GY317      Half Unit
Geographies of Urban Violence

This information is for the 2025/26 session.

Course Convenor

Prof Gareth Jones

Availability

This course is available on the BA in Geography, BSc in Environment and Sustainable Development, BSc in Environment and Sustainable Development with Economics, BSc in Geography with Economics, Erasmus Reciprocal Programme of Study and Exchange Programme for Students from University of California, Berkeley. This course is available with permission as an outside option to students on other programmes where regulations permit. This course is available with permission to General Course students.
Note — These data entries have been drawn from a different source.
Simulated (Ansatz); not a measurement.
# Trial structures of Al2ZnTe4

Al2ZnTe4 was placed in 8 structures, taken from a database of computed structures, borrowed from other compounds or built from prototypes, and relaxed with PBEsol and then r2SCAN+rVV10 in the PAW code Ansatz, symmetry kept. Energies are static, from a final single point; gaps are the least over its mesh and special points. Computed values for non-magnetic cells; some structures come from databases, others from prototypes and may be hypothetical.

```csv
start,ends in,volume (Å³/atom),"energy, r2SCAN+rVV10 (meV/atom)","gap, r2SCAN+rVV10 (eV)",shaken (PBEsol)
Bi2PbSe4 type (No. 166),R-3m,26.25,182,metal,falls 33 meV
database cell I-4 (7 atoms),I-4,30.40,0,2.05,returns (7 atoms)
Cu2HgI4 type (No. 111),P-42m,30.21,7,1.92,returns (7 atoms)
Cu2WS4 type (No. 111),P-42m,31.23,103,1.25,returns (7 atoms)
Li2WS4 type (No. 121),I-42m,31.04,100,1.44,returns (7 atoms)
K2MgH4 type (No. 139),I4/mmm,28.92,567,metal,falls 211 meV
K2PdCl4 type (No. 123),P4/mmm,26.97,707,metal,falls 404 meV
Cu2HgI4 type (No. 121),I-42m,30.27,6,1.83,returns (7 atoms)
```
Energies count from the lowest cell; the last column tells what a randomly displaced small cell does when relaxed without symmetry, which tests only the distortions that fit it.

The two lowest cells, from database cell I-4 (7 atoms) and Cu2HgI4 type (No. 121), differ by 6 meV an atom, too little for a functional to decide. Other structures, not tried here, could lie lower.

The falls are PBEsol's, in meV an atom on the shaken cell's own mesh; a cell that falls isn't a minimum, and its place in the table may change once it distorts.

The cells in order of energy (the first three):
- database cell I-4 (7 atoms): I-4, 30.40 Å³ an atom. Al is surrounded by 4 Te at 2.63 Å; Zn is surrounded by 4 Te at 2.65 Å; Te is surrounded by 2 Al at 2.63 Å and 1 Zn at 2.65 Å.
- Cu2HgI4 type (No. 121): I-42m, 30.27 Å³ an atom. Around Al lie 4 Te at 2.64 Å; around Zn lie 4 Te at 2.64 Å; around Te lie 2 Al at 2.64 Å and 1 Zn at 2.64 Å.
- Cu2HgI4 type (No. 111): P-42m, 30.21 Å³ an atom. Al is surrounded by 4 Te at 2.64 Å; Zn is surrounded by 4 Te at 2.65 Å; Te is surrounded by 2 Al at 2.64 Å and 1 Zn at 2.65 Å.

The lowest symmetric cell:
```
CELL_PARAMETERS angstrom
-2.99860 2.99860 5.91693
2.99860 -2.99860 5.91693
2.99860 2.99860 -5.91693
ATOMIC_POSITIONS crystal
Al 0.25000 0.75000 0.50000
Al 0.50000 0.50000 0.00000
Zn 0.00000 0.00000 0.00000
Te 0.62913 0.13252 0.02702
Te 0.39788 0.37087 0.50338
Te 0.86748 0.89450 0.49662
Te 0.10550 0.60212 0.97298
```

This course is capped. Places will be assigned on a first come first served basis

Course content

The course examines the relationships between urban space and different forms of violence. Cities are often depicted as inherently, even naturally, violent spaces such that the urban condition is understood to generate, reproduce and transform violence, while for many people the urban experience is framed by living with possibilities of violence and the effectiveness of security measures. The course will analyze four main claims. First, the case for understanding violences as plural socio-spatial processes that produce urban spaces. Second, the case for urban processes such as planning, infrastructure interventions, and segregation producing violences. Third, the case for understanding how people’s everyday lives are framed by violences and policy responses, and how these affect their relations with cities. Fourth, the case for cities as spaces for innovations in violence management and reduction. Students will be introduced to an interdisciplinary range of literatures plus materials from think-tanks, film, and journalism, and if possible, engagement with civil society and policy-makers. The course aims to challenge the dominance of US and European focused research to understandings and policy prescriptions to violences in cities and draw from perspectives relevant to the Global South.

Teaching

10 hours of lectures and 10 hours of classes in the Winter Term.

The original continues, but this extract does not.